Every organization makes hundreds of decisions each quarter. Strategy pivots, vendor selections, hiring freezes, architecture choices, budget allocations — they happen in meetings, get captured in notes, and then vanish into a Notion graveyard or a shared drive nobody searches.
Three months later, someone asks: Why did we pick Vendor X over Vendor Y? The answer lives in a transcript from a Tuesday standup that nobody tagged, indexed, or made retrievable. The person who made the call left the company. The rationale is gone.
This is the organizational memory problem, and it costs real money.[8] Teams re-litigate settled questions. They reverse decisions without knowing they existed. They build on assumptions that were explicitly rejected six months ago.
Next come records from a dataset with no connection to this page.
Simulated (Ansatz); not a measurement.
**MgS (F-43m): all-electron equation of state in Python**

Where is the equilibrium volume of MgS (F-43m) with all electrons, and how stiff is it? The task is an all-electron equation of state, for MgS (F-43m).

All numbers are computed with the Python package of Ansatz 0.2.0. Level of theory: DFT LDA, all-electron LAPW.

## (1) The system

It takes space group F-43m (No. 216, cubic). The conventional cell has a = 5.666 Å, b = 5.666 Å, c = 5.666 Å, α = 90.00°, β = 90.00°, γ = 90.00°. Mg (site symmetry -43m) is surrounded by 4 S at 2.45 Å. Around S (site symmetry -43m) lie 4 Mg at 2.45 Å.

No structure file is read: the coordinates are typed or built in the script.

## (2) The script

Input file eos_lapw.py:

The fix is not another documentation initiative. People already have documentation fatigue. The fix is a Cowork agent workflow that processes meeting transcripts automatically, extracts decisions into a structured schema, and — critically — attaches review triggers that tell a separate scanning agent when to surface them again.
The Decision Decay Problem
Why organizations lose their own decisions within weeks
Most knowledge management systems treat decisions as a documentation problem. Write it down, put it somewhere, hope someone finds it. But documentation alone has three failure modes:
Capture failure — Nobody writes the decision down in the first place. The meeting ends, people move to the next thing. Action items get tracked, but the reasoning behind the action does not.
Retrieval failure — The decision was documented but lives in a format that resists search. It is buried in paragraph 7 of meeting notes from February 12th, tagged only with the meeting series name. Nobody thinks to look there when the question resurfaces.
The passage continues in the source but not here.